“I’m trying. I’m trying everything I can do to be able to get back and play,” Woods, 41, said today on “Good Morning America.” “I love that event. It’s meant so much to me in my life.”
It was 1997 when Woods broke into super-stardom by winning The Masters at the age of 21, becoming the tournament’s youngest winner and first African-American winner. Woods has won The Masters four times in all, earning his last victory in 2005.
“It has so much history and meaning to me that I’d love to get back,” said Woods, whose new book “The 1997 Masters: My Story,” chronicles his historic 1997 win.
Woods, the father of two young children, said it is not just his physical difficulties alone that are preventing him from earning the green jacket at The Masters once again. The 2017 Masters kicks off next month.
“My priorities have changed a lot," Woods said. "My kids now dominate my life and I think that’s a good thing."
He added, "I know that the mind is sharp, I just need to get the body willing to do it. That’s the hard part is getting the prep time in.”

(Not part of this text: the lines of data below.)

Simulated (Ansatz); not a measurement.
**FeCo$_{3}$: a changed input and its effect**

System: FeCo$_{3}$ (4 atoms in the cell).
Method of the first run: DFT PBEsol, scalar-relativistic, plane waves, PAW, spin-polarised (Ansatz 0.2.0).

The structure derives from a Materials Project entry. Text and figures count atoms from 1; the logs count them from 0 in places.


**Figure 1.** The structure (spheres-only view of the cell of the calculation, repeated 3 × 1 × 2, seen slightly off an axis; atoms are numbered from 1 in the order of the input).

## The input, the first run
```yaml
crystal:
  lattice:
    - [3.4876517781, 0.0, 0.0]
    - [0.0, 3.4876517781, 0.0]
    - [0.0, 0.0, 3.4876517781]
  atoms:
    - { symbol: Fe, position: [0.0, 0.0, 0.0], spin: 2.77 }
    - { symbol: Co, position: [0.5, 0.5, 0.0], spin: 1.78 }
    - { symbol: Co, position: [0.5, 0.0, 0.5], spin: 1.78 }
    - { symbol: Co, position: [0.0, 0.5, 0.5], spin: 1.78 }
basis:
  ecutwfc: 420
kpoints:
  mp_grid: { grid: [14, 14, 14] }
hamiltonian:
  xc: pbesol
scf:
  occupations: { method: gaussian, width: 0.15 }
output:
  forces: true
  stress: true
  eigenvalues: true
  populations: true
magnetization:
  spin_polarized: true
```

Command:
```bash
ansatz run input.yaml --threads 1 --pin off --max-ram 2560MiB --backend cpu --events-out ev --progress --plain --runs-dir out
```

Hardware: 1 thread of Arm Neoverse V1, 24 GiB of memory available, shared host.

When it comes to raising his two children with ex-wife Elin Nordegren, Woods said he relies on lessons he learned from his own father. Earl Woods was a military veteran who was famously by Woods’ side throughout his golf career.
“My dad would always make sure when we talked he never sat above me,” Woods said of one lesson from his dad. “He always made sure he was eye level and so he was talking to me and not down to me.”
“I do the same thing with my kids,” Woods said. “It’s amazing the bond that you can build that way."
"The 1997 Masters: My Story" is on sale now.